The above StreamGraphs show the texts delivered by Obama and McCain recently on the American economy. Click on either one to see more detail. Obama's remarks, given the title Renewing American Competitiveness, were delivered at Kettering University in Flint, Michigan on June 16th, 2008. John McCain delivered his remarks concerning America's Leadership in the Global Economy to the National Restaurant Association, in Chicago, Illinois, on May 19, 2008. Of course it's more informative to actually read the texts but these things do jump out from the graphics:

  • McCain mentions 'tax' a lot more than Obama
  • McCain mentions 'tax' a lot more towards the beginning of his speech than the end
  • McCain mentions the large numbers 'million', 'billion' and 'trillion' a lot, they aren't prominent in Obama's remarks
  • Obama mentions 'teachers', 'schools', and 'education' a lot, not McCain
  • They both discuss 'jobs' and 'trade' although trade is a bit more prominent towards the end of Obama's speech
  • Obama mentions 'oil' and 'energy'
  • McCain mentions 'farmers' and 'subsidies'
  • Obama mentions 'Bush', McCain doesn't mention him with any prominence

My Twitter ID

By: Jeff Clark    Date: Wed, 18 Jun 2008

I've been having fun playing with Twitter data lately. It's a wonderful playground for those interested in analyzing text data. I'm also starting to actually use the service a bit more for early announcements of projects I'm working on. Feel free to follow Jeff Clark to see my updates. I try and keep my signal to noise ratio pretty good :-)

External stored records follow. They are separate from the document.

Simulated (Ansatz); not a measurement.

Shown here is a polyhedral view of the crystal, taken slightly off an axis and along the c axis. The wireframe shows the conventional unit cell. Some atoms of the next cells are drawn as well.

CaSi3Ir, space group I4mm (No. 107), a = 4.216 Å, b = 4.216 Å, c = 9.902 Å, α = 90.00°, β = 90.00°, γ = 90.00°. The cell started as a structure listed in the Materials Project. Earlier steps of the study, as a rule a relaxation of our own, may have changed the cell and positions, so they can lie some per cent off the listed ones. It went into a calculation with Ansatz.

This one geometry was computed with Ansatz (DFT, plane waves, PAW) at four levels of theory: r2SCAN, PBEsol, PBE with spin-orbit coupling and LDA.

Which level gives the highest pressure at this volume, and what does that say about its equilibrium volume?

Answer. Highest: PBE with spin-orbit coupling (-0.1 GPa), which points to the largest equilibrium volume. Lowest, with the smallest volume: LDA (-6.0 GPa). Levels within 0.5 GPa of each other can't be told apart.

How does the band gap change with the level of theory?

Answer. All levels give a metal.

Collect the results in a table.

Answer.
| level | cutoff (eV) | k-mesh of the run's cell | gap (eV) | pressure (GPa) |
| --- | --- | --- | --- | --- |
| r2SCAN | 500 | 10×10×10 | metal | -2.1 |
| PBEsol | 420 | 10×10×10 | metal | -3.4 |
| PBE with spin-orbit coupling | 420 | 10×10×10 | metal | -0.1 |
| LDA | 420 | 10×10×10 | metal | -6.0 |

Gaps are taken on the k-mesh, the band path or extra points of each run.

Little Brother StreamGraph

By: Jeff Clark    Date: Tue, 17 Jun 2008

I have created another StreamGraph, this one for the book Little Brother, by Cory Doctorow. Click on it to see a larger version. It shows the distribution of proper noun references across the text. Here are a few things you can pick out from the graph:

  • major people referenced seem to be Darryl, Ange, Van
  • lots of secondary characters like Charles, Marcus, Mom, Dad, Jolu
  • Jolu appears primarily around the middle of the text
  • Ange referenced much more often in the second half of text
  • About 1/3 through the text there are lots of references to Booger, Zit, and Pigspleen none of which seem to reappear afterwards to any great degree
  • Booger, Zit, and Pigspleen seem associated with Internet, Xnet
  • Masha figures prominently in the end of the text but not beforehand

See the post Tom Sawyer Character StreamGraph for a very brief description of how it was constructed. The design of the graph is based loosely on those created by Lee Byron.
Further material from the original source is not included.